Housemasters are now Deans, according to an email sent to the high school community from the principals of both Newton North and Newton South. Their reasoning makes sense: As an extension of the word “master,” housemaster has negative connotations.
First aldermen became city councilors, now housemasters are called Deans. We’re on a roll. What should be next?
The principals’ email follows. It’s a clear explanation of the thinking behind the decision.
January 26, 2016
To the Newton North and Newton South communities,
We are writing to announce a change of terminology for Newton’s high schools: The “Housemaster” title in each school will be replaced with “Dean.”
We are making this change because we believe that the words we choose to describe ourselves indicate our values and beliefs. The usage of words also changes over time, and the intentions of those who chose a title over a century ago may be betrayed by new meanings.
The term “Housemaster” is an extension of “master,” which is a word meaning “teacher” in a different century. While it is important not to lose touch with our history, it is also important to recognize when current meanings of words hamper our ability to establish who we are and what we care about. The term “master” has powerful negative connections that override the more benevolent definition from previous eras. The word no longer communicates the supportive, welcoming relationship that our Housemasters share with their students. “Dean,” on the other hand, is a term used throughout education to mean a person in authority over a specific academic area.
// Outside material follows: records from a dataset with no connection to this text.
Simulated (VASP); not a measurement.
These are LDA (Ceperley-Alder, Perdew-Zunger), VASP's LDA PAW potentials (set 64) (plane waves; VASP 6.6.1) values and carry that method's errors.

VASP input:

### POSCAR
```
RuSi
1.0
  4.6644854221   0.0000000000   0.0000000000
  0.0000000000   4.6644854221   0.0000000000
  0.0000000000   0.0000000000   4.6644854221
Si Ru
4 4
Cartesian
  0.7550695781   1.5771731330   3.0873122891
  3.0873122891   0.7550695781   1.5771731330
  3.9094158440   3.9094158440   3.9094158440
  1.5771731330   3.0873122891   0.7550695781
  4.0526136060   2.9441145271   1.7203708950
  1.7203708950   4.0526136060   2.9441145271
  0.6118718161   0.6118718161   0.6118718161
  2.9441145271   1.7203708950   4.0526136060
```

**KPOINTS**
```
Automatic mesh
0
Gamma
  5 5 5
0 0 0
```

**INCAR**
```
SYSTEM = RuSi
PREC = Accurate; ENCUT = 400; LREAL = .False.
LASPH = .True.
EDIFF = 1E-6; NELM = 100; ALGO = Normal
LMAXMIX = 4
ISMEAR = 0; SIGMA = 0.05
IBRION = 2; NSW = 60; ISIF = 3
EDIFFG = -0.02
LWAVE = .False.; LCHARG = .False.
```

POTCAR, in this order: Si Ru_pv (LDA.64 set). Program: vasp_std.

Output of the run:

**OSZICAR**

Housemasters will now be formally known as “Dean of Wheeler House,” “Dean of Riley House” and so on. This is only a change in title – our Deans will continue the same supportive work with students, families, and faculty as before.
We are most fortunate to have eight wonderful educators in our two schools overseeing the emotional and academic needs of our students. We think that this title will better convey their relationship and connection with our students.